This agreement falls under the First Nations Policing Program, a federal initiative to enhance police services to First Nation and Inuit communities.

It will send 17 dedicated RCMP officers to Yukon First Nations communities, with the federal and territorial governments splitting the cost.

Three police officers stationed in Kwanlin Dün will follow the stipulations set out in the letter of expectation.

The two officers currently stationed in Kwanlin Dün now fall under this agreement, with a third officer dispatched “very soon,” according to Scott Sheppard, the Yukon RCMP’s chief superintendent.

The letter was signed at the Kwanlin Dün Potlach House on Tuesday morning. It prioritizes communication, relationship building, KDFN youth partnerships and community safety.

Once the officers are stationed in Whitehorse, they’ll be required to meet with the KDFN every three months to discuss the implementation of the letter’s requirements.

This accountability mechanism is an important step for the future of policing, Bill said. The letter of expectation is a “living document” that may change according to the needs of the community.

The letter sets out a number of requirements for officers.

To build relationships with the community, officers are expected to “interact and be visible with the public on a daily basis.”

They will attend a minimum of five community and cultural events per year; patrol the community twice per shift; work with vulnerable persons; and sit on boards and committees as required.

To engage with youth, RCMP officers will organize and participate in recreational activities like sporting and community events. 

The letter encourages officers to plan and participate in “cops vs. community/youth” sporting competitions and spearhead community safety campaigns, like anti-bullying and substance-abuse awareness presentations, in schools.

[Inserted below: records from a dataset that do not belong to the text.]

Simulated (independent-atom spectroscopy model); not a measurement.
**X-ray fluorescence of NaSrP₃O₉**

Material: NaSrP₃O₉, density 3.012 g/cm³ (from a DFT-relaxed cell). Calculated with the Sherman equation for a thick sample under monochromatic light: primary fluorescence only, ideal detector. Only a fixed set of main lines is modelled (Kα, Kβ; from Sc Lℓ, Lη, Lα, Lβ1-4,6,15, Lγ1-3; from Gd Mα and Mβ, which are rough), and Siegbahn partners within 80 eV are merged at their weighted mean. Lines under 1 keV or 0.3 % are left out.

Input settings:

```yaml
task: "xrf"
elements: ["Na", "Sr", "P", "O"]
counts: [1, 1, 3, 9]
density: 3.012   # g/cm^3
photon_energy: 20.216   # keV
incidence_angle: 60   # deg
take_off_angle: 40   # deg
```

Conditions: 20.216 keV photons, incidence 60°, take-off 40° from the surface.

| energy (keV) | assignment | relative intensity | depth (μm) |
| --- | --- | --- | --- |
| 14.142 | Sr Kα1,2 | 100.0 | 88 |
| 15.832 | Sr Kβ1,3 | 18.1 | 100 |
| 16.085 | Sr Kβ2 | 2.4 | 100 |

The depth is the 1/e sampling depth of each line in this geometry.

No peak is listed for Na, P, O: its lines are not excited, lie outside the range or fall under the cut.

A “community consultative group” will be established and meet every three months, in between the meetings with the three officers, to address community policing matters. It will consist of representatives from the KDFN’s Justice department, Community Safety Officer program, elders council and youth council.

Bill is optimistic that collaboration between the KDFN and RCMP will improve community policing.

“I have hope and trust in our commitment to work together to bring this new vision to reality,” she said.

“We welcome the three dedicated RCMP to our community and will extend a helping hand to them. 

“We will be teaching them about who we are and where we came from so they understand our needs and help ensure a safer future for everyone, something that I believe is critical.”

The KDFN will provide the three officers with cultural awareness training. Establishing an informed relationship will be pivotal to establishing trust between officers and KDFN citizens, Bill explained.

“Our history and the role the RCMP played in it, it’s been a difficult history; it’s been a troubled history,” Bill told the Star following the signing.

Residential schools, the building of the Alaska Highway and the first relocations are all in the living memory of KDFN citizens.

“Although Kwanlin Dün has done a lot to repair that relationship, we still have a bit of a ways to go,” Bill said.

Sheppard said the letter of expectation arrives at a time when the RCMP, as a whole, are undergoing changes. 

Across the country, Black Lives Matter protests are dovetailing with calls to defund the police in favour of funding a wider spectrum of social services. 

“This is a really interesting time in policing right now, especially in the RCMP,” Sheppard said.

“There’s a lot of pent-up frustration and desire to see change, change in policing, and I think this letter of expectation is going to clearly spell out what those expectations are and provide, equally important, an accountability process to make sure we meet those.”

Bill said policing services should be adjusted to better reflect the needs of individual communities.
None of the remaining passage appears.